Training Pipeline and Offline Batch Feature Computation
Training Data for Personalization Models
Personalization models train on logged interactions: (user, query, item, context, outcome) tuples. The challenge: you need both long-term and short-term features reconstructed at training time. This means joining user profile snapshots with session logs at the exact timestamp of each interaction. Using current user profiles for historical interactions leaks future information.
Offline Feature Computation
Long-term user features (profile embeddings, category preferences, price sensitivity) are computed in daily batch jobs. Process: aggregate last 90 days of user interactions, compute feature values, store in offline feature store. These features change slowly, so daily refresh is sufficient. For training, snapshot these features and join by timestamp: training example from March 5th uses the user profile as it existed on March 5th, not today's profile.

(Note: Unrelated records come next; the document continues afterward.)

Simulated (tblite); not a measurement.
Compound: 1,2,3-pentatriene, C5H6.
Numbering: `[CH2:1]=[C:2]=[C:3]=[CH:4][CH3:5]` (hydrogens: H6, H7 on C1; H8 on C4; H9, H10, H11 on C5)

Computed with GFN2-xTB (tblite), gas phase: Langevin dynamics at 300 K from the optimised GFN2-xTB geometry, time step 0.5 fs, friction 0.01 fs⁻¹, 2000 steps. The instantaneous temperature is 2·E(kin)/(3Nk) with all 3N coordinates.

Reconstructing Session Features for Training
Session features (clicks before this search, session embedding) must be reconstructed from logs. For a search at timestamp T, find all clicks by that user in the same session before T. Compute session embedding from those clicks. This is expensive: for each training example, replay the session up to that point. Optimization: pre-compute session state at regular checkpoints (every 5 minutes), then compute delta from checkpoint to example time.
Point-in-Time Correctness
Every feature must reflect its value at interaction time, not current time. User profile: use March 5th snapshot for March 5th examples. Session features: only include clicks before the search, not after. Item features: use item embedding as it existed then (items change: titles update, prices change). This prevents the model from learning to use future information that won't be available at serving time.
Serving-Training Parity
The same feature computation code must run in both training and serving. If offline batch uses Python and online serving uses Java, subtle differences cause training-serving skew. Solution: define features in a shared language or format, generate code for both environments, run automated tests comparing offline and online feature values for sampled examples. A 2% feature drift can cause 5-10% model quality degradation.